Oil prices fell to a three-week low in Asian trade on Thursday, extending recent losses as concerns over a potential global supply glut grew following OPEC+’s revised forecast of a surplus in 2026. The dip also came as a stronger U.S. dollar and muted optimism over the end of the U.S. government shutdown weighed on crude markets.
Brent crude futures for January dropped 0.3% to $62.54 per barrel, while West Texas Intermediate (WTI) futures slipped 0.3% to $58.31 per barrel by 20:37 ET (01:37 GMT). Both benchmarks recorded sharp declines of around 3.5% to 4% in the previous session.
OPEC’s latest monthly report revealed that the organization now expects a small surplus in oil supply by 2026, driven by higher production from both OPEC members and non-OPEC producers. The group also revised down its global demand forecast for the same year to 43 million barrels per day (bpd), implying a modest oversupply of around 20,000 bpd if current production levels persist. This outlook aligns OPEC more closely with the International Energy Agency (IEA), which has projected a larger surplus. The IEA is expected to release its monthly oil market report later Thursday.

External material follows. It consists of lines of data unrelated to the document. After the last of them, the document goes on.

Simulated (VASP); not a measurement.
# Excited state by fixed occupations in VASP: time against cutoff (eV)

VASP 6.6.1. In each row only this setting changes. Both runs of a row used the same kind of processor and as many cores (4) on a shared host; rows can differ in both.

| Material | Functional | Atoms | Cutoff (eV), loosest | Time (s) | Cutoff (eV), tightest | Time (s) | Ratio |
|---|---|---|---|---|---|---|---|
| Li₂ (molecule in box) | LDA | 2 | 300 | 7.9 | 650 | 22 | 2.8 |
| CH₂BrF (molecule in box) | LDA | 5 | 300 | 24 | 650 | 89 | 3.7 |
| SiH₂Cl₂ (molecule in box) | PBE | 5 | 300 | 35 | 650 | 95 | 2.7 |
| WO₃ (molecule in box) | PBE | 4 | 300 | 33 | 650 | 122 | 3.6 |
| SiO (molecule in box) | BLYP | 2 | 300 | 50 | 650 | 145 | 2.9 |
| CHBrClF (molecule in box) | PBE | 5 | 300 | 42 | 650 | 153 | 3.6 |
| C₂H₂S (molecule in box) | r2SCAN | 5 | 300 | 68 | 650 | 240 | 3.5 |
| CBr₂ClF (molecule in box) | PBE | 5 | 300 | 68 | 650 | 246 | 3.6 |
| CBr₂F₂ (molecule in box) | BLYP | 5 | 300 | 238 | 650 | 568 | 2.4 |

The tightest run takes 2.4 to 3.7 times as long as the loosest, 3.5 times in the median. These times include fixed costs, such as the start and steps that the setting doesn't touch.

Despite OPEC’s plans to halt further production increases in the first quarter of 2026, its steady output growth throughout this year has heightened market fears of oversupply. Traders now worry that rising inventories could pressure prices further into next year.
Meanwhile, the U.S. House of Representatives passed a bill ending the country’s longest-ever government shutdown, with President Donald Trump expected to sign it into law. The move provides some relief for fuel demand concerns, as government operations resume and key economic data releases restart, offering renewed clarity for the world’s largest oil consumer.